Was just casually (well ok maybe it’s more compulsive than that) browsing HN and was pleasantly surprised to find tus on the front page. I’m one of the core contributors and happy to answer questions. Although it’s late here so it may take a few hours while I’m asleep :)
People ask that more yes, on the surface they have a lot in common. Both can be used to transmit huge files, both can chunk files up and only transmit remaining parts, and pick up and resume at a later point in time, and (in case of tus optionally with the Concat extension) send these chunks simultaneously.
Tus however works as a thin layer on top of HTTP, so it’s easy to drop into existing web sites/load balancers/auth proxies/firewalls. BitTorrent ports are often closed off on airports/hotels/corporate networks. But websites work. And if you can access a website, you will be able to upload files to it with tus.
Another difference is that tus assumes classic client/server roles. The client uploads to the server. Downloading is done via your regular http stack and not facilitated by tus. BitTorrent facilitates both uploading and downloading in single clients. It is more peer-to-peer and decentralized in nature, where tus clients typically upload to a central point (like: many video producers upload to Vimeo. Not very contrived as Vimeo adopted tus).
There are more differences (Discoverability, trackers, pull vs push, pulling from many peers at once) but the comment is getting very long so I hope this already helps a bit :)
Yes that is very helpful. Our s3 storage backend for tusd uses it, and our https://uppy.io file uploader does too, usable directly from the browser (so you can choose to not use tus at all with it). S3 resumable uploads do come with a few limitations that make some people still choose tus tho:
* chunks need to be >5MB which can be problematic on flaky/poor connections (rural areas, tunnels, clubs/basements, people on the move switching connections all the time)

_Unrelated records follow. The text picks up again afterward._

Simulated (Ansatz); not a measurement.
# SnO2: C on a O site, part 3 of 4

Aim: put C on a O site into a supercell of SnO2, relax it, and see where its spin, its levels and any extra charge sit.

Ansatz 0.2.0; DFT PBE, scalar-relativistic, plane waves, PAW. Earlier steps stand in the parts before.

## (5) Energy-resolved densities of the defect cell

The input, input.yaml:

* your s3 bucket needs to allow write by the world, or you need to deploy signature authentication
* there’s an s3 vendor lock-in some might worry about
* not an open protocol, no chance of advancing it with the community
That said, that still leaves a large audience for direct s3 resumable uploads and I’m thankful aws offers it!
That’s a fair point. And I guess with e.g. Minio you could selfhost too.
S3 is great and in fact, at Transloadit we deploy a content ingestion network (reverse cdn) of many regional tusd servers, close to our customers’ end users, but they all ultimately save to S3 using multipart. We’re happy S3 customers.
So why the extra layer. Because this let’s us offer resumability below 5MB, lower regional latencies, roll our own auth, and switch to a different cloud provider without introducing breaking changes at the customer facing side (assuming the new cloud bucket provider does not offer an S3 compatible interface, or even just a slightly incompatible one)
Ultimately you’re still locked-in with AWS protocol-wise, and there’s no community platform for advancing it, so addressing any of these issues is going to be hard.
If I read the spec correctly, PATCH method is actually more of APPEND, no?
It would seem logical and practical to allow PATCH to modify any part of a resource that is already present on the server and/or to extend it by appending. This would also make the whole thing useful beyond resuming of interrupted uploads, e.g. to allow for rsync-style updating of existing files.
Yes, APPEND is not an official HTTP method though. Allowing to modify parts at any location makes things a little bit more complex and comes with some overhead. If you do need to upload multiple chunks simultaneously, you can opt into our Concat extension however, which does exactly that. Our latest blog posts has some images to illustrate.
My point is that you appear to be pushing for adoption of an extension that handles one specific use case for PATCH, when a more general extension is trivially possible with little to no extra effort.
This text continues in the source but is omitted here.